Thai Victims Join the UN on World Day of Remembrance for Road Traffic Victims
About 300 people from all walks of life, including 50 wheelchair bound victims of road traffic accidents, will join the United Nations on the World Day of Remembrance for Road Traffic Victims on Sunday, 18 November 2007, in Bangkok.
They will proceed from Amphorn Garden to the UN Building, head office of the Economic and Social Commission for Asia and the Pacific (ESCAP), at 0900 hours. Mr. Apirak Kosayodhin, Bangkok Governor and Event Chairman, will deliver a speech to mark the occasion, after which he will take part in a flower-laying ceremony in remembrance of road traffic accident victims.
The procession is being organized by the Don’t Drive Drunk Foundation, together with the Victims Against Drunk Driving, and the Reduction of Traffic Accidents groups.
Worldwide, over 3,000 people are killed and over 100,000 are injured on roads every day. In the Asia-Pacific region, an estimated 440,000 people were killed and 20-30 million injured in road traffic crashes last year alone, costing the region an estimated US$ 100 billion.

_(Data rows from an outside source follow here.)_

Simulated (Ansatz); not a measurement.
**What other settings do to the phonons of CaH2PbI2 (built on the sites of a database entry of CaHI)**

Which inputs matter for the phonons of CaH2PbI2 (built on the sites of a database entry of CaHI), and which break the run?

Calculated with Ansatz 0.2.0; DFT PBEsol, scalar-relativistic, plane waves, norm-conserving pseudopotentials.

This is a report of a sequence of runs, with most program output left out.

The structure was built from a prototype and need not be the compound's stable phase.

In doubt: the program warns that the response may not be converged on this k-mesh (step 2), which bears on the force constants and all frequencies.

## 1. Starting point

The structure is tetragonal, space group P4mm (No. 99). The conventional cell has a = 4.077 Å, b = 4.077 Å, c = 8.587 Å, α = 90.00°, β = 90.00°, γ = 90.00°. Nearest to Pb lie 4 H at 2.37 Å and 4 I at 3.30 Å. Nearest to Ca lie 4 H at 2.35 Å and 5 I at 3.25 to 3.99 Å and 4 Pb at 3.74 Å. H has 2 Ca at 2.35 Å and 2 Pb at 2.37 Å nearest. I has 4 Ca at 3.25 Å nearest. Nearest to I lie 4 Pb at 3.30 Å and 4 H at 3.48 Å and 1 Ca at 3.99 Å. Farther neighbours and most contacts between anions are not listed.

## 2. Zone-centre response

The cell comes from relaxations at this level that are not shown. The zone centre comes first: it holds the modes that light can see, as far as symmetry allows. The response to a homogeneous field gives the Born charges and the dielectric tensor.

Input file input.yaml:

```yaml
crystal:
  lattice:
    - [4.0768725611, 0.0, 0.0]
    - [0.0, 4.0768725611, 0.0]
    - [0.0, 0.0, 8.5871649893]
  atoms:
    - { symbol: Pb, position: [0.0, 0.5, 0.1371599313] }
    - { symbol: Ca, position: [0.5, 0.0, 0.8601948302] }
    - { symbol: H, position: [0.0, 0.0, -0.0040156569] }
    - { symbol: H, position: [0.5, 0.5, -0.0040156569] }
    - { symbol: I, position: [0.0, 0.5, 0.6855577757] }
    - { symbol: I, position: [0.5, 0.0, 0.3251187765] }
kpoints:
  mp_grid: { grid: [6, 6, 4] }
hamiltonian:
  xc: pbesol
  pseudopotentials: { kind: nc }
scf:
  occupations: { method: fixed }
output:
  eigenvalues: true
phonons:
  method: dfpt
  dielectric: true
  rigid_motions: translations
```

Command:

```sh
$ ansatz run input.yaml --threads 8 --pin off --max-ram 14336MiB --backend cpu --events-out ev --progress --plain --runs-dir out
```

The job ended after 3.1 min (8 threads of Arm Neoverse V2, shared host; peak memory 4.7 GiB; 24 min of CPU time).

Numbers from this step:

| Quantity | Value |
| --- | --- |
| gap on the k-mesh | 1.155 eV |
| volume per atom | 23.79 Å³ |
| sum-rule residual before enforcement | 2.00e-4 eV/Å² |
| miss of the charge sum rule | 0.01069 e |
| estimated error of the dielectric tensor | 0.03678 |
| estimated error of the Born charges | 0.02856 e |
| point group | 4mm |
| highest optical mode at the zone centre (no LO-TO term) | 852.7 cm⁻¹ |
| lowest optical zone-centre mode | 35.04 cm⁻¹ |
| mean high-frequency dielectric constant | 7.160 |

Road traffic accidents are a leading cause of death in Thailand. According to the Don’t Drive Drunk Foundation, 12,609 people were killed in Thailand last year and 834,380 were injured, of whom 83,438 became handicapped as a result. The average economic cost of one road traffic accident death is three million baht (about US$ 100,000).
The United Nations officially designated the third Sunday in November of every year as the World Day of Remembrance for Road Traffic Victims, as an “appropriate acknowledgement for victims of road traffic crashes and their families’’ in 2005 by a General Assembly resolution on improving global road safety.
Transport ministers attending the Ministerial Conference on Transport which was organized by UNESCAP in November 2006 in Busan, Republic of Korea adopted the Ministerial Declaration on Improving Road Safety in Asia and the Pacific.
In the declaration, the ministers pledge to save 600,000 lives and prevent a commensurate numbers of serious injuries on Asia-Pacific roads over the period 2007 to 2015.
The ESCAP secretariat estimates that achieving the Declaration’s overall goal would lead to savings of US$ 15 billion per year.